Chef Leticia Is Working Hard To Put Brazilian Cuisine On The Map

It’s futile to resist introducing Leticia Moreinos Schwartz as the chef from Ipanema.

She was born and raised in that song-famous district of Rio de Janeiro and now, as a resident of Weston, is on the verge of achieving celebrity status as America’s Brazilian cooking guru.

She pops up on YouTube in dozens of daytime television cooking clips, a minor stardom born from the success of her first cookbook, “The Brazilian Kitchen.” It won the 2010 Gourmand Award for best book on Latin American cuisine. But there are two clips, both from public TV cooking shows, that exemplify where Moreinos Schwartz came from and where she might be going.
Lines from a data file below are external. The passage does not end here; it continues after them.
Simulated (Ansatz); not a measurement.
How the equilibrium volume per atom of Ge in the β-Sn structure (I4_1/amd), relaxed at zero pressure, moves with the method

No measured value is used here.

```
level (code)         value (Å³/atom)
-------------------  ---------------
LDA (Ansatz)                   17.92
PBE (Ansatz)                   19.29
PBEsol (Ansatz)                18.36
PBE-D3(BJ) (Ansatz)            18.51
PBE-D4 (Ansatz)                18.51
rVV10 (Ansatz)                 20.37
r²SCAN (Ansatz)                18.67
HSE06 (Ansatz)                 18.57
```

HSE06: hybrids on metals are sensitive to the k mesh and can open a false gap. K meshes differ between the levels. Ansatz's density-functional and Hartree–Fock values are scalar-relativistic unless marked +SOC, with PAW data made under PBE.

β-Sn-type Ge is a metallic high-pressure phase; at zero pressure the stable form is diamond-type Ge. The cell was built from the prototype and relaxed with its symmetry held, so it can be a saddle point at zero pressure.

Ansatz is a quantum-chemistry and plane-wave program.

There she is on Sara Moulton’s “Week Night Meals” shopping at Banana Brazil, a favorite deli market in Danbury, and then cooking in Moulton’s kitchen. And there she is with Hubert Keller, the celebrity chef from San Francisco, but now she’s back where she started, talking and jogging with Keller on the beach in Ipanema, before taking him on a tour of her favorite Rio tea rooms, chocolate shops and restaurants. The clip is from one of several 30-minute episodes featuring her and Keller timed to coincide with this summer’s Olympics Games, which are being hosted in Rio.

“It was a marathon. It was exhausting,” Moreinos Schwartz says of the intense 10-day shooting schedule. Even so she says she enjoyed jogging on the beach, in tights. Besides, the Keller show probably will boost her cookbook sales, especially of the second, “My Rio de Janeiro,” published in 2013. The airtime should also be good for a cooking show of her own that is in development. Tentatively titled “Brazilian Kiss,” she says it “is a mission of joy and love. It’s not an easy task.”

Moreinos Schwartz, who has lived in Weston since 2005 with her husband and two children, has a cooking pedigree that is part privileged, part home-grown and part hard-earned. Both her parents were bankers, who nevertheless recognized a child so interested in cooking that they gave her her own recipe notebook when she was 8. One of the first she recorded was for Pao de Queijo, the small round cheese breads that she says are iconic to Brazilian tables.

She already was apprenticing with the family’s live-in housekeeper, a woman named Dilma, and remembers helping her shape the cheese breads, as well as the rounded fudge balls called brigadeiros that are another icon.

“We’d scoop them and roll them and make little portions,” she says. “We used to talk for hours when we were rolling. I was just a little child.”

By age 15, Moreinos was imagining a career in cooking, but with few culinary school choices in Rio, she got a degree in economics instead. Then, on a trip to New York City, she discovered the French Culinary Institute, now called the International Culinary Center.

“That’s when I had that aha moment. This is what I’ve been looking for all my life,” she says.

She enrolled in 1997 and started on what has become a reality TV subgenre.

“I lived the young (chef) lifestyle,” she says. “I was burning my arms and working in restaurants. I was washing dishes and peeling carrots for hours and hours. I was a line cook and getting yelled at. I really wanted to soak up everything I could.”

Because of her school and her commitment, she got internships at renowned restaurants like Le Cirque. What might have been a high-adrenaline career was interrupted by marriage and children and the move to Connecticut, first to Norwalk, then to Weston.

She made adjustments and began teaching cooking in continuing education classes. Those led to private classes and catering and back to the Culinary Institute for a course in food journalism. Even though she speaks Portuguese, Spanish and English fluently, Moreinos Schwartz worried she lacked the writing skills her book demanded.

“I wanted detail,” she says, to improve on existing Brazilian cookbooks she found too vague. “They write something like bake in oven until golden brown. They don’t give the temperature. They don’t say what are the possibilities for error.”

At the time, Brazil was enjoying its international “moment,” she says, with the approach of the 2014 soccer World Cup, then the Olympics (that will occur in the shadow of an enormous corruption scandal).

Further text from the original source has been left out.